On Sunday, my e-mail once again brought me, by happy accident, two mailings (as it happened, back-to-back this time) on a theme (AMZ pseudonyms this time). As reported in that day’s posting, “Gigantic cylinders”, the earlier fortuitous confluence had to do with two gigantic solid-cylindrical things: one raunchy — porn actor Sir Peter’s gigantic penis — and one innocent — White Giant calla lilies — while Sunday’s pseudonymy theme involved, first a raunchy name — Baxxx, the name of a fitness model and gay porn actor (aka Baxter Linn), who’s now the spokesperson for the Fleshjack masturbation sleeve — and then, in the very next message, an innocent name — BigAlex, the trade name for a fancy walking cane that my friend Bonnie Bendon Campbell uses.

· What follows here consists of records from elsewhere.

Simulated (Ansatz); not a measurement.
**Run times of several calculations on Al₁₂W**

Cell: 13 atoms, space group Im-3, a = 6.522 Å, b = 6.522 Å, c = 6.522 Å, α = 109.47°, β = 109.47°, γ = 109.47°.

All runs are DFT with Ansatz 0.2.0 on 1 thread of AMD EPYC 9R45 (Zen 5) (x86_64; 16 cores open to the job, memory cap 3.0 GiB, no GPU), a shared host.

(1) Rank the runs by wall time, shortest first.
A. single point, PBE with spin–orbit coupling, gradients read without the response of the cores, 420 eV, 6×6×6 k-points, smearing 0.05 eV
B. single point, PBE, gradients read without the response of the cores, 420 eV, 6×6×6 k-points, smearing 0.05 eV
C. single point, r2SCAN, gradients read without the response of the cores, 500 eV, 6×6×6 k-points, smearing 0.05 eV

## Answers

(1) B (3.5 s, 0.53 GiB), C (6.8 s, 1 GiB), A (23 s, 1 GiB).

Both of these names fortuitously allude to AMZ pseudonyms. I am sometimes Alex Adams, or just Alex, and I am sometimes ba (for biiig arnold, a playful spelling for the jocular Big Arnold). I am also the creator of XXX-rated comic homoerotic collages, so I could be said to be baXXX. And then from Big Arnold and Alex for Arnold, we get Big Alex / BigAlex.

Knowing the history of my pseudonyms, Bonnie was entirely aware of the significance of the name BigAlex, so sent me a photo of her cane. Fleshjack’s guy being called Baxxx, however, was just a wonderful surprise — an onomastic windfall.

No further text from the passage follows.